INITIATOR OR AGGREGATOR

A bank could be any of the following: the owner of the payment account, the account service provider or the third party which either initiates payments or becomes the aggregator.A common misconception is that an aggregation service simply lists all the activities of different accounts under the same name, with account-holder permission.

Norton describes this as a “very thin use case” and mentions Yodlee and Mindtree in the US who already provide such services.

As an example, Norton suggests energy company B2C, supplying energy to consumers, in PSD2 terms, being a trusted third party and initiating the payment for the energy itself.

However, while the advantage here for the energy company is obvious, there seems little incentive for customers to break away from direct debits.

More consumer-beneficial is the mortgage application scenario, which will enable banks to make a lending decision from viewing statements via an API, saving said consumer having to provide statements.

This can speed up the application process tenfold – or, as Norton puts it, to “seconds, rather than days and weeks” – and could be a genuine draw for a customer.

“I think that is what is behind PSD2. [The European Commission] is trying to achieve a market where there is innovation, where there is a combination of these things which will help the consumer, and which will help the small business.”

DATA MANAGEMENT

GDPR requires explicit consent for an external party to be able to use a person’s data.

And a person can change their mind, so the business or bank needs to be set up to accommodate a data set to be removed entirely at the request of the consumer – and have a record of it.

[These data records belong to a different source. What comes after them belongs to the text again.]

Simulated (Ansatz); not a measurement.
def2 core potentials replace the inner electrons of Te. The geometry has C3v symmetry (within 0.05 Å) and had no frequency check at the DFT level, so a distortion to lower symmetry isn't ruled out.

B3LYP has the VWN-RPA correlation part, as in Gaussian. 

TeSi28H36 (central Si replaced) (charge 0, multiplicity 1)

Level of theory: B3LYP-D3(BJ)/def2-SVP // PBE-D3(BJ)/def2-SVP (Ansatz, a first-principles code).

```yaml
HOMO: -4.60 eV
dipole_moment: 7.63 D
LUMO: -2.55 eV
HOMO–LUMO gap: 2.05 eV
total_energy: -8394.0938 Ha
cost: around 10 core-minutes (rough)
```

It also means that the consumer can control exactly what data is shared. They might, for example, decide that a third party may only access one account, such as a current account, and not a savings account. So the institution or bank needs to flexible enough to share subsets of data as well.

“That is described as a data-management problem,” Norton notes. “It’s not insurmountable. You’ve got to have care and attention to detail, and to some banks, that is a problem.”

And there is the authentication of the third party. It is a pretty safe bet that certain challenges will arise in the overlap between PSD2 and GDPR.